Experian’s data corroborates this, showing a massive 9.7% increase in Home Equity Lines Of Credit (HELOCs) from ‘23 to ‘24. This increase could explain the slight 3.2% reduction in personal loans in 2024. Swapping one loan type out for another. A transfer of debt spurred by rising home valuations with better rates rather than a better ability to repay any of it.
With the increase in borrowing, it follows then, that a Forbes survey revealed almost 70% of respondents reported using over 20% of their income to repay debt.
3. Decreased Repayment Power
A well known fact is that American workers’ wages have been stagnant for decades. Purchasing power is not rising and wages are not increasing fairly with the increase in productivity. The study that produced graph below is from 2015, but things haven’t changed much.

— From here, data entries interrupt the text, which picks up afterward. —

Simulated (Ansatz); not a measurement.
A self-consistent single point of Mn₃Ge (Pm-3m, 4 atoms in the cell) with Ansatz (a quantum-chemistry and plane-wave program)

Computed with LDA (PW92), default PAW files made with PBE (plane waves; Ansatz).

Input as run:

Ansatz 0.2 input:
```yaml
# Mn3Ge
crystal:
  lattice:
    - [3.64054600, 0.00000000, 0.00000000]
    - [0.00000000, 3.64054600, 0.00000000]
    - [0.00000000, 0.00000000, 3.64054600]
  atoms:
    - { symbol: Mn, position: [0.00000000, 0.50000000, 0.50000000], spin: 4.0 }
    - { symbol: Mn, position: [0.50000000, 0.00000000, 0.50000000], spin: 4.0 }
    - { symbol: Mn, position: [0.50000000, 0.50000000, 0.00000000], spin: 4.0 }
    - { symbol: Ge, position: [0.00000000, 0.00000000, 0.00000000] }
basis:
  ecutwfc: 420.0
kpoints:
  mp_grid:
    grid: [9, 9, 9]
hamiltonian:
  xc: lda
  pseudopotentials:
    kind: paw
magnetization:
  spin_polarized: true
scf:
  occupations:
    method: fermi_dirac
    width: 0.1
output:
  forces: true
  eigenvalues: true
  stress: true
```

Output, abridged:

A recent Forbes article talked to several financial professionals. They are in agreement that, still to this day, trends in unemployment and wage growth are reducing the spending power of Americans. On the flip side of the trade, prices have been increasing. Americans are facing higher home prices and mortgage rates while also grappling with more debt than ever before. We can plainly see the purchasing power of the consumer dollar decreasing over the last five years alone when looking at the US Consumer Price Index. This is a 20 percent drop in value from the 39 mark to the 31 mark ((8/39)x100). We’ve lost 20% of the purchasing power we had five years ago.
We can see further proof of the American financial struggle by looking at savings rates. The American savings accounts grew appropriately for most of the 2010s with people saving around 6% to 8% of their income. Then in 2020, nationwide lockdowns and government stimulus sent the rate skyrocketing to 32%, a once-in-a-lifetime spike. Currently in 2025, savings rates sit around 3.5%, as inflation, debt, and the cost of living take 97% of people’s income. 3% savings is nothing. If you make 50k a year, you’ll manage to save 1.5k that whole year. Is that enough to cover a financial shock like injury, car repair, house repair, job loss, etc?
The same Forbe article also addresses that many people are dipping into retirement savings. “I have seen two trends regarding 401(k) hardship withdrawals,” says Wirtz. “The number of withdrawals has ticked higher, but the average request amounts have ticked lower. This suggests to me that there are stress signs that are visible but not alarming.”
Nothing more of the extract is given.